Fifteenth Judicial Circuit Court Clerk’s Office Strikes in Mount Carroll
By TONY CARTON | For The Prairie Advocate News
MOUNT CARROLL – A labor dispute between the Clerk of the Circuit Court in Carroll County and her staff reached the boiling point Monday when three members of the clerk’s office failed to report for work citing the lack of good faith negotiation on the part of the clerk, Sheri Miller.
“This is not an economic strike; it has nothing to do with money,” said Zack Ross who represents the strikers through his position as Manager with the United Brotherhood of Carpenters and Joiners of America, Local 790.

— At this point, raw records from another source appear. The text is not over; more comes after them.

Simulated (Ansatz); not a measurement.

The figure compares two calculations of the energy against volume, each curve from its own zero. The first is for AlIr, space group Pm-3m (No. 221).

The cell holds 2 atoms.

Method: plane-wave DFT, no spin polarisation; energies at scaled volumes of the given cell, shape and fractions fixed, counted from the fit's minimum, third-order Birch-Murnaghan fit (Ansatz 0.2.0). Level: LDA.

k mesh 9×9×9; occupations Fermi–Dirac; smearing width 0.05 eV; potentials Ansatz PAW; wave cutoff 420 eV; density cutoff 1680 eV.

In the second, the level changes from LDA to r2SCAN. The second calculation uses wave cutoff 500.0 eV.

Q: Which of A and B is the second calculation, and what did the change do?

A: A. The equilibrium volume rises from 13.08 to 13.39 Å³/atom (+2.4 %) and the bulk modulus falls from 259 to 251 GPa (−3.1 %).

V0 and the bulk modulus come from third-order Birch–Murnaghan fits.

He said Miller received a letter from his office the first week of August notifying her of their intent to modify or amend the current collective bargaining agreement and to negotiate a successor agreement.
“In that letter it states that she should contact me for available dates and times so we could meet and negotiate,” Ross said. “Well, she never contacted me, ever.”
He said he waited to hear back from Miller until November 18 when he sent her a five-day notice of the group’s intent to strike thinking when she received the strike notice she would contact him to begin negotiations, but when she failed again to contact him and the contract expired he instructed the clerk’s staff to stay home.
“We didn’t strike Monday [December 1] on the basis that maybe she will call me,” Ross said. “I didn’t want to take it to the street and have a bad scene or whatever you want to call it. I tried to give her the ability to reach out to me, but the girls were instructed not to go to work because they didn’t have a contract.”
Miller said she is waiting for them to give her their demands.
“I have not gotten anything from them on what they want except for a five-day notice to strike,” she said. “When I got that five-day notice to strike I gave it to the State’s Attorney. He tried and tried and tried to call Mr. Ross who is the union person and he [Ross] failed to return any calls, so they went out on strike,” Miller said.
Carroll County administrator Michael Doty said the circuit clerk’s office is, by Illinois constitution, a separate division of the State of Illinois and not part of the county government.
“We actually have four separate units of unions,” said Doty. “We have the FOP. We have the Teamsters. We have a carpenter’s unit that negotiates an agreement with the county and then we have a carpenter’s unit that negotiates with the circuit clerk. The circuit clerk is the only one that signs to that contract; the county does not. On the other three, the county board signs to the contracts.”
He said the locally elected circuit clerk is part of the judicial system which has offices in the county building, and the clerk is the employer, not the county.
“Our agreement is signed and county employees are at work,” Doty said. “The clerk negotiates with the union representative of her staff, but apparently that is not happening. They are on strike; county employees are not.”
Ross said the clerk’s office contract ended November 30 and since that date the clerks have not had a contract.
“We haven’t even sat down to an official bargaining session to go through language or economics; there’s been nothing,” Ross said. “There is no contract there and without a contract they are not going to go to work.”
He said the strikers had not picketed Friday, December 6 because he termed that day as a cooling off period and has scheduled a meeting in Springfield with a representative of the courts on Monday, December 9.
“I am hoping this is resolved Monday,” Ross said. “They want to go back to work. I want them to go to work. It is all up to her [Miller]. I mean if she wants to get a contract they will hopefully be back to work on Tuesday. I’m going to stay with this Monday, as long as it takes.”
Miller indicated she is considering other options.
“I thought when you were on strike you picketed or you went back to work; one or the other,” she said. “On Monday and then again on Friday, when they weren’t out picketing I think it is a ‘No call-no show’ and they quit. That’s my opinion.”
When questioned directly about whether the strikers are unemployed because they were not on the picket line Monday and Friday of last week, Miller said, “That is a possibility.”
Ross said negotiating and settling on a contract has never been a problem in the past.
“I’ve been their representative for around 17 years; prior to that they were never unionized,” he said. “A contract has never been a problem and I don’t know what her issue is. She is in a position as an elected official where nobody has authority over her. It’s like she is abusing her position. I don’t get it. A lot of people don’t get it.”